Goals

Non-Euclidean Geometry

We will explore the 2000 year history and development of one of the most interesting ideas to arise in western civilization. Our approach will follow that of our author (Greenberg) who uses historical vignettes as motivation and the axiomatic method as the primary tool for understanding the basics of non-Euclidean Geometry.

Reading/Writing

It is important that you read the text. In fact, developing the ability to read technical material with understanding is one of the primary goals of this course. Another is to fine-tune the ability to present written arguments clearly and gracefully. It is easier to do this in mathematics than most other disciplines since the standard practice is to explicitly justify every claim.

Proof

Most of this course, either directly or indirectly, deals with the issue of ``proof''. In particular, you will learn what it means when a mathematician claims to have proven a fact and through your paper, you will explore other notions of proof. Our primary tools for the study of mathematical proof are exactly the same as those used by our author (Greenberg) in his presentation of non-Euclidean geometry: elementary formal logic and the axiomatic method.

Course Information

Non EUCLIDEAN GEOMETRY MATH 300-A

Spring Semester 2003

MATH 300-A	Geometry	10:00 A.M.	M,T, W , F
Bryan Smith	Thompson 321-E	756-3562	bryans@ups.edu

ROOM

Thompson 320

OFFICE HOURS

9:00 A.M. - 10:00 A.M.	Monday, Tuesday, Wednesday, and Friday
10:00 A.M. - 11:00 A.M.	Thursday (PROBLEM SESSION)

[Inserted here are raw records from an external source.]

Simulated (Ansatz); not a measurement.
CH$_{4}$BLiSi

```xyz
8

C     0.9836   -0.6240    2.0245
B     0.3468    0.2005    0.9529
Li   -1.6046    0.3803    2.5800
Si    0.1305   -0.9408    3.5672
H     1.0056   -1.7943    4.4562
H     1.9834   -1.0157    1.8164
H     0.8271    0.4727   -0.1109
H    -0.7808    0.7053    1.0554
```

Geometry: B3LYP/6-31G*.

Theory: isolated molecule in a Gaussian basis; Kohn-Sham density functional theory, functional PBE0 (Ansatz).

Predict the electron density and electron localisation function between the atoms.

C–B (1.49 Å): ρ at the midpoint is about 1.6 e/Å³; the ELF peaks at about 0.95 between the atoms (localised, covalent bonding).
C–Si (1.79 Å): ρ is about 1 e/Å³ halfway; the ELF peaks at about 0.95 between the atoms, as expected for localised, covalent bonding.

I am also happy to meet at any other time we can arrange. You can set up an appointment after class, by phone or with e-mail.

TEXTBOOK

 

Euclidean and Non-Euclidean Geometries, 3rd Edition , Greenberg, ©1993,

W.H. Freeman and Company

Science/Math majors should consider obtaining a scientific word processor.

COURSE CONTENT

 The formal prerequisite for this course is Calculus 122. This means you should be familiar with the basic methods and techniques for thinking about and solving mathematical problems. However, the actual topics covered in calculus will not occur in this course until chapters 7 and 9. Most of the semester will be spent following an axiomatic treatment of Euclidean and hyperbolic geometry and, time permitting, will finish with a brief overview of Felix Klein's transformational approach. The axiomatic approach is called `synthetic' geometry while Klein's approach is currently referred to as `modern' geometry.

Geometry is a proof-based course offered by the mathematics department and as such fulfills both the university's ``Writing in the Discipline'' and the department's contract major writing requirements. In fact, a large portion of this course will be devoted to determining, and putting into practice, what it means to `prove' a mathematical statement. This means there will be at least as much focus on providing detailed explanations of why the mathematical tools work as on when, where and how to use them. Hence, in all of your work, you will provide clear justifications for each and every step of your written argument. Remember this when you are writing up your projects.

READING

Developing an ability to read and understand a (relatively) technical piece of writing is a primary goal of this course. This skill is fundamental not only for those who wish a career in science but also for anyone who wishes to be an ``educated'' member of society. Hence, careful reading of the texts is an integral part of this course - especially since lectures will not be word-for-word reiterations of the material in the textbook. I recommend multiple readings of the material as we cover it since technical material is extremely difficult to grasp quickly.

HOMEWORK

There will be homework assignments almost every day. All problems will be graded on content and accuracy. One-third to one-half of the problems will be outlined in class and will also be graded on clarity of exposition. When you prepare the problems that are outlined in class, think of them as writing assignments because they will be graded as such. Remember, they are expository papers written in support of a claim you are making about the validity of your argument.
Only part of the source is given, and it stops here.